Book Review: Circe

Image from Amazon.com

If you’ve been paying any attention at The Starving Artist, then you know I am up to my neck in Nanowrimo, the National Novel Writing Month when writers write about 1700 words per day until they have a “novel.” As part of my project this year—a YA fantasy adventure trilogy, book one—I have immersed myself in music, movies, and books that vibe similar to what I am writing. One of the books I chose was Circe, partly because I already had it on the shelf with the intention to read it, but also because my project has elements of almost-mythology and a darkness that I assumed would be part of the story of Circe, the Witch of Aiaia.

Madeline Miller has been very popular the last several years for just two books: Circe and Song of Achilles. I read and reviewed Achilles about a year ago, and I could not put that sucker down, though I called it “book-candy-ish,” not quite my style, etc. It is a “gripping, sweep-you-off-your-feet experience” and a “homoerotic retelling of a Greek myth likewise steeped in legend and period history.” I mention these things because I was surprised while reading Circe that it feels like a very different book, almost like a different author (though she does throw in a reference with a wink now and again to Achilles and Patroclus). Sure, Circe, written later, is also a retelling of Greek mythology, but Miller wasn’t handed an already-famous classic epic (The Iliad for Achilles), but had to weave together many myths related (or sometimes only by time or place or other characters) to Circe and combine that with a bunch of made-up stuff to create an actual novel-worthy story from Circe’s antics. I think that is where the main difference in experience lay. (There were also differences that I found surprising: mainly that she removed more explicit sex descriptions, a la Twilight.)

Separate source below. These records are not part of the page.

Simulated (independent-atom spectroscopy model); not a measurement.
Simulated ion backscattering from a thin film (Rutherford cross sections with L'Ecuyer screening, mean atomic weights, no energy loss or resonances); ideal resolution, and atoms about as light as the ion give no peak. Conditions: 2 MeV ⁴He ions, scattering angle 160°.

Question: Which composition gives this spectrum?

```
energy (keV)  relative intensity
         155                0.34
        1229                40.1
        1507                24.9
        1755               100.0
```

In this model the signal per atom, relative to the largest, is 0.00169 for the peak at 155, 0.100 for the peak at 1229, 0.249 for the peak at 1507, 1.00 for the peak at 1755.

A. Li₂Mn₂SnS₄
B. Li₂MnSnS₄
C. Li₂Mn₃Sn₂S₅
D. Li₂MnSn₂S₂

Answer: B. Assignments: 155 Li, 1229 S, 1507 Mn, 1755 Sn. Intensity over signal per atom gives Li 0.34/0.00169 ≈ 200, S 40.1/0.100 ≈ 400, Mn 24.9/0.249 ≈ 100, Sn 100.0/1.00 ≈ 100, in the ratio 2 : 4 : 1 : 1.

I mean, though Miller messed with The Iliad, the drive of plot was still there, built in. Circe felt more like a series of anecdotes, probably because it is. I can just imagine Miller poring over her research, wondering who Circe was, how she became the Witch of Aiaia, what might have compelled her to do the things she’s credited with, and then piecing together what she had and drawing lines out to all these other mythical bits and pieces. There is a level on which Miller was very successful with this, but I wasn’t as impressed as I wanted to be. There is a complete character there with a backstory, motivation, consistency, etc., but quite frankly I didn’t want to spend all that much time with her. I got a little bored. And then you have these through-lines connecting these myths and Circe’s emotional past that explain (sometimes explain away) her deeds (including many bad deeds). The era of the villain, perhaps, is coming to an end, but I found myself not wanting to be all like “poor lady, she was raped and that’s why she murdered all those people,” or whatever. And then, on top of that, putting all those already-existing stories together worked but I found it a little clunky. Like where is this story going? It wasn’t as cohesive as one usually likes to see in a novel, especially one that is so popular (not an academic read).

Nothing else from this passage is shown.